But if you want to know how conservatives think, fight, and win, it’s a must-read.
Authors Mollie Hemingway and Carrie Severino dramatically detail the nomination and confirmation of Brett Kavanaugh to the Supreme Court, and the unsuccessful effort by Democrats to use Ford’s accusation of sexual assault to stop it. The book forces readers to consider the ferocity of partisan politics and the human consequences. It also raises legitimate questions about the #MeToo movement, and the commitment to believing victims, no matter how fuzzy their memories, versus the rights of the accused to due process and presumption of innocence.
It won’t change any minds on that score, either. But it’s still worth reading.
Above all, “Justice on Trial” is a lesson in how different things look, depending on your ideology. When Kavanaugh testified, I saw a privileged white man mad enough to cry at the prospect of losing a coveted seat on the high court to a girl who wasn’t part of his Georgetown Prep social circle. Kavanaugh supporters — most notably, President Trump — saw a nominee locked, loaded, and ready to fight to the death for his nomination.
Ford accused Kavanaugh of sexually assaulting her at a high school party decades ago, a charge that went from anonymous letter to riveting public testimony before the Senate Judiciary Committee. Even the authors seem inclined to believe someone assaulted her at some point in her life. But Ford couldn’t recall the exact time or place of the alleged attack. No witness could corroborate her account, and Kavanaugh passionately denied it. The book argues that there was never enough evidence to credibly accuse Kavanaugh as the assailant and that, aided by a friendly media, Democrats slimed a good man they were determined to destroy.
To that end, the authors defend Kavanaugh’s teenage honor to the hilt, dismissing well-documented stories of a high school culture that celebrated drinking and partying. The book also traffics in speculation about Ford, suggesting she, too, was a heavy drinker with a salacious high school past — as if that excuses any assault she may have endured.

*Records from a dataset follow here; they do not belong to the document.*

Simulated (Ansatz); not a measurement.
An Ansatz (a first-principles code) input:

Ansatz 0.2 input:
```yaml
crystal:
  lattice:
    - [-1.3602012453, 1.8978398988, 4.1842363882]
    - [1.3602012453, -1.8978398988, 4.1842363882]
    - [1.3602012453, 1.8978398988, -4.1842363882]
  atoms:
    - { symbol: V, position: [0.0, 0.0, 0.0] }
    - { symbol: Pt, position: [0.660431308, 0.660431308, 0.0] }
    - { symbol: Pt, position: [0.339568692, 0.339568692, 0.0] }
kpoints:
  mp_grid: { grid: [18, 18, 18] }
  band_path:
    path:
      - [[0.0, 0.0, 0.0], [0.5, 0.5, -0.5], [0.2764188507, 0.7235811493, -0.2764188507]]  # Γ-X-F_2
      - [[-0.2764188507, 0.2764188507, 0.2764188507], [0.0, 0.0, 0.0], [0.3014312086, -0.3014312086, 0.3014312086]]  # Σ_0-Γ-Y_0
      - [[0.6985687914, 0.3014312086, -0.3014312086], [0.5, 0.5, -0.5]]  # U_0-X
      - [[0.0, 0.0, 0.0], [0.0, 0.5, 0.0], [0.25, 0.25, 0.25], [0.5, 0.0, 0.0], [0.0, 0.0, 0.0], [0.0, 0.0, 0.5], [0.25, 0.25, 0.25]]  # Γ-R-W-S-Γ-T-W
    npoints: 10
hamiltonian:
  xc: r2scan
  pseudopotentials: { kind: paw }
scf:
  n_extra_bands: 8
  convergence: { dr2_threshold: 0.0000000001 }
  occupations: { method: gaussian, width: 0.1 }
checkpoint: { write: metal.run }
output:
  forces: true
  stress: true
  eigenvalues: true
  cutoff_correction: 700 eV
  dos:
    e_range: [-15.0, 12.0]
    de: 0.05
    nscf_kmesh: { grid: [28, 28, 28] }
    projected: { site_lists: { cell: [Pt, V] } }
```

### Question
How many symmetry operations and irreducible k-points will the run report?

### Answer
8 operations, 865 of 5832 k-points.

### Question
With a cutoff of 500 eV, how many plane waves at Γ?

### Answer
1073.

For liberals, much of the book is like looking into a fun house mirror. Everything is upside down and distorted. For example, Melania Trump telling her husband “You know that woman is lying, don’t you?” (after Blasey Ford’s testimony before the Senate Judiciary Committee) isn’t a Stephen Colbert joke. It’s presented as a deep revelation, “held by millions of other women and men who were silenced in media discussions that day.”
Republican Senator Lindsey Graham of South Carolina is not an over-the-top Kavanaugh shill but a “volcano of indignation,” and the engineer of an electric moment — “This is not a job interview. This is hell” — that helped turn the tide for Kavanaugh. By the same light, Republican Senator Susan Collins of Maine did not betray women by supporting Kavanaugh; she withstood immense pressure from nasty protesters and stood up for principle.
But the authors do make some valid points about discrepancies in Ford’s story, which were drawn out by Rachel Mitchell, the Arizona prosecutor whose questioning of Ford at the Senate hearing was mocked by the media. And they also raise legitimate questions about much-touted reports of other alleged sexual misconduct by Kavanaugh. A Yale classmate recounted a story of a man who might have been Kavanaugh exposing himself to her. Michael Avenatti, the lawyer who once represented Stormy Daniels, who had an affair with Trump, also put forward a woman who made gang-rape charges against Kavanaugh.
What the media saw as a pattern, Kavanaugh and his supporters saw as desperation, and reason to fight. They did, and won.
Kavanaugh opponents aren’t giving up. Now House Democrats are asking the National Archives to release records relating to Kavanaugh’s time in George W. Bush’s White House.
Sorry, that’s a lost cause. Read “Justice on Trial,” and get ready for the next big battle.